International Women’s Day Is Not for Corporations
Corporate giants like Shell might try to co-opt International Women's Day – but they'll never be able to erase the radical history of generations of socialist women who fought to establish this day across the world.
In a scarcely believable publicity stunt for International Women’s Day (IWD), Shell is changing its name to “She’ll” in the name of female empowerment. It’s part of the global oil giant’s new “She Will’ initiative to highlight women in leadership positions at the company.
The tagline? “#MakeTheFuture gender balanced.” For a company whose business practices are destroying our planet, and our futures with it, I find it hard to believe this is done without irony.
This is the latest attempt by a corporate giant to co-opt International Women’s Day and the feminist movement. In recent years, IWD has been marked by the likes of McDonald’s, who flipped its “M”; KFC, who replaced Colonel Sanders in its logo with his wife, Claudia; and Brewdog, who released a pink beer. This year, search on Google for “international women’s day” and the top result you’ll find is internationalwomensday.com – a thinly disguised marketing tool for the likes of Amazon, HCL and Avon.

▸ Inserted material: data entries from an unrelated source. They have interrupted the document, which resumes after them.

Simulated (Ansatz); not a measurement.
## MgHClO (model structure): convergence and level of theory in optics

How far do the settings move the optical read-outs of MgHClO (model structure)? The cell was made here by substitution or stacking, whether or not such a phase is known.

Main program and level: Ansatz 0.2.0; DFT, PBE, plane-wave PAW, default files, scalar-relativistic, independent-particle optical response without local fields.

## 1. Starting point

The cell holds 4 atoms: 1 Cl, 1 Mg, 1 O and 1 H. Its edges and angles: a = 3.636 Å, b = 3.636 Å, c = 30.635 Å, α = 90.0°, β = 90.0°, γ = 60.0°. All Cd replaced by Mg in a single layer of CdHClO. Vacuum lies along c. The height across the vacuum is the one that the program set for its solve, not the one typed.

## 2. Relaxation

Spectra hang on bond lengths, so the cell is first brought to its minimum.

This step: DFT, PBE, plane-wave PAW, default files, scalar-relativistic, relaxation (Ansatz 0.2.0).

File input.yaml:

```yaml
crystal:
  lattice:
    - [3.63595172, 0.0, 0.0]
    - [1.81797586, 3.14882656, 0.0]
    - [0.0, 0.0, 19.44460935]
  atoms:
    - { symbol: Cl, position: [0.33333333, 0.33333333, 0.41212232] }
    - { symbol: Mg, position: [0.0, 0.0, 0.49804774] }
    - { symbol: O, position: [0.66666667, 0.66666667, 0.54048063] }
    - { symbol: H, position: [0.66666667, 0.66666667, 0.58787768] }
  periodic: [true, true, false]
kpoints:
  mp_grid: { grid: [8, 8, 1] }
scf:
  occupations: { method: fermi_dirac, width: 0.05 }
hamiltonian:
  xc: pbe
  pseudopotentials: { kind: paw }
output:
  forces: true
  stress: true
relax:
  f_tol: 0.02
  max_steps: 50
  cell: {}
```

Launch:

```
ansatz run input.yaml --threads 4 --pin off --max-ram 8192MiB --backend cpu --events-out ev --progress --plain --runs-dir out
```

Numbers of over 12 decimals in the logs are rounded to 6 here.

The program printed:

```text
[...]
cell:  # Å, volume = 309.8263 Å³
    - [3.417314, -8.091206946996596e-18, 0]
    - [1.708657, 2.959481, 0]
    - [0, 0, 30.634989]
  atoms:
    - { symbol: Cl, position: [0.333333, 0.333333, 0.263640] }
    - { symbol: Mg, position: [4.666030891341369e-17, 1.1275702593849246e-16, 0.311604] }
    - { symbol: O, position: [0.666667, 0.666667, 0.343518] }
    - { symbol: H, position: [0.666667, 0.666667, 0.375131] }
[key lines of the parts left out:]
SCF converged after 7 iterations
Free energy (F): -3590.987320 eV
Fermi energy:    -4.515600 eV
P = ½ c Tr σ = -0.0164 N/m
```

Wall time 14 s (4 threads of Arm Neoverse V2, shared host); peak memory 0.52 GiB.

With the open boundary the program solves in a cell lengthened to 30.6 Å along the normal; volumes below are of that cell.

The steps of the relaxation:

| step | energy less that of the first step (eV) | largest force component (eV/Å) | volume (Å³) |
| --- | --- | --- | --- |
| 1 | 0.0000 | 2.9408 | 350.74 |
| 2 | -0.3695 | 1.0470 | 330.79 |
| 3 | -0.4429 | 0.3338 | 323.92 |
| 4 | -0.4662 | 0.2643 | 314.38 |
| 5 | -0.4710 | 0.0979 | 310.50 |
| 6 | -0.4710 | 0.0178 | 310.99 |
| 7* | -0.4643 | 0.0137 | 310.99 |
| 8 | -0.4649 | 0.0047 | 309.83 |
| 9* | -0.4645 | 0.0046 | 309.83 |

In co-opting IWD, these corporations not only erase their own exploitative practices – which almost always disproportionately impact women – but also the political meaning and history of the day. International Women’s Day was not always used to launder corporate reputations. It was formed to demonstrate the power that women hold when we organise together. International Women’s Day was born of struggle.
In 1908, thousands of working women marched through the streets of New York, demanding shorter hours, better pay, and voting rights. Shortly afterwards, delegates for the International Conference of Socialist Women met in Copenhagen, where they proposed a proclamation for an “International Women’s Day” to be held every year.
They demanded female suffrage, rights for working women, support for mothers, the provision of nurseries, and free meals in schools. They were explicitly socialist and unashamedly internationalist. They demanded not just equality, but also liberation.
In preparation for the first IWD march in 1911, held on March 19 to commemorate the 1848 revolution in Berlin, women in Germany handed out leaflets reading “Working Women and Girls! March 19 is your day. It is your right. The Socialist women of all countries are in solidarity with you.” More than a million women took the streets.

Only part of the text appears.